Monday, September 29, 2014

When Blogging Becomes a Slog

[ed. Sometimes you're inspired, sometimes you're not. It must be grueling to produce original content every day. Much of what you see on the web today is derivative, so even with curation/aggregation blogs like this one, it takes time to separate the wheat from the chaff. But, since revenue generation has never been an issue here, no worries. Our motto: all the news you need, whenever we feel like printing it.]

Is the first generation of design bloggers aging out of the blogosphere? Or is this just a new twist on an old business story, updated for the Internet age?

Pam Kueber, the midcentury design expert behind the blog Retro Renovation, is 55, and she sees the Petersiks’ escalating stress levels and unhappiness simply as evidence of the latter: A passion turns into a hobby, which becomes a full-time career. “And in some predictable period of time, it consumes your life and sucks the joy out if it,” said Ms. Kueber, finishing the arc. “That last part of the Shakespearean tragedy is what you have to be mindful of not letting happen.”

A tricky thing to avoid as a full-time blogger, considering that the Internet never sleeps, readers want fresh content daily and new social media platforms must be mastered and added to the already demanding workload. Add to that the economic challenges of blogging full time. As Grace Bonney of Design Sponge lamented earlier this year in a “State of the Blog Union,” advertising rates have dropped significantly because advertisers are flooded with options.

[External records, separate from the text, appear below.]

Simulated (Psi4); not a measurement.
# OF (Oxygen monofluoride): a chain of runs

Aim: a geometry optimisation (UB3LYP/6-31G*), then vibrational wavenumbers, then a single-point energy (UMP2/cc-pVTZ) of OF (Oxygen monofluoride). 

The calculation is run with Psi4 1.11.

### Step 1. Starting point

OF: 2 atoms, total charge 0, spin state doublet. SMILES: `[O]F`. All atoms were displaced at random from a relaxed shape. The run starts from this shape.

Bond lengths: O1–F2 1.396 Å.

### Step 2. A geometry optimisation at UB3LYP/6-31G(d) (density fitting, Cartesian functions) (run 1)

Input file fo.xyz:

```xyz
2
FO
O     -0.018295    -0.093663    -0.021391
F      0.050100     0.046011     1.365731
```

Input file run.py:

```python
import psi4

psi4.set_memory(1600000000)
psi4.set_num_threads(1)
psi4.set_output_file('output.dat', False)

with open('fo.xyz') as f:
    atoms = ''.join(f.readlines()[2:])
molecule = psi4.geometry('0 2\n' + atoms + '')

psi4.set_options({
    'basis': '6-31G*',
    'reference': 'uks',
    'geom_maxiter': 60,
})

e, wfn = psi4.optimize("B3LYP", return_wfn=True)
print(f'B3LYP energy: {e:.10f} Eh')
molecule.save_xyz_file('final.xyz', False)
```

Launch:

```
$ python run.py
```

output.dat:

To earn money, many bloggers have had to embrace sponsored content, breeding distrust among readers. Several Young House Love readers, for instance, thought the giveaways were product placements in disguise, even though the Petersiks maintained they weren’t compensated for doing them.

“If readers begin to suspect that your content is heavy on product placement, if they see excessive amounts of sponsored posts, you risk losing what’s most important, which is trust and authenticity,” said Ms. Kueber, who still relies largely on banner ads and has so far done only two sponsored posts.

And blogs that focus on the home come with their own particular set of challenges. Unlike a personal style blog, in which generating new content can be as simple as getting dressed in the morning, producing a decorating or D.I.Y. blog involves considerable time, expense and domestic upheaval. (...)

The Petersiks were early adopters of the blog format and hardly could have anticipated the success and opportunities that would result from telling strangers about redoing the dreary den of their starter home. But from the outset, the couple forged an intimate bond with their audience that went beyond fix-it projects. When they staged their D.I.Y. wedding in the backyard in 2007, they posted an album’s worth of photos, complete with a cost breakdown (cupcakes and s’mores: $125). And when Ms. Petersik had life-threatening complications during the birth of their first child, she shared the emotional story online.

The couple also worked tirelessly. Barely had they finished one total home redo when they bought another fixer-upper and then a third, as if they were trapped on a house-jumping hamster wheel by the need to generate blog content. Last November, the couple posted a to-do list for their latest home, a stately brick four-bedroom with a showcase lawn. If you print the list, it runs to 20 pages. You could exhaust yourself just reading it.

Erin Loechner, who publishes the blog Design for Mankind, said that professional bloggers like herself take on very demanding, self-imposed workloads. “I think there’s a fear that if we post less, our readers will find that content elsewhere,” she said. And yet many bloggers don’t want to complain for fear of sounding whiny or ungrateful.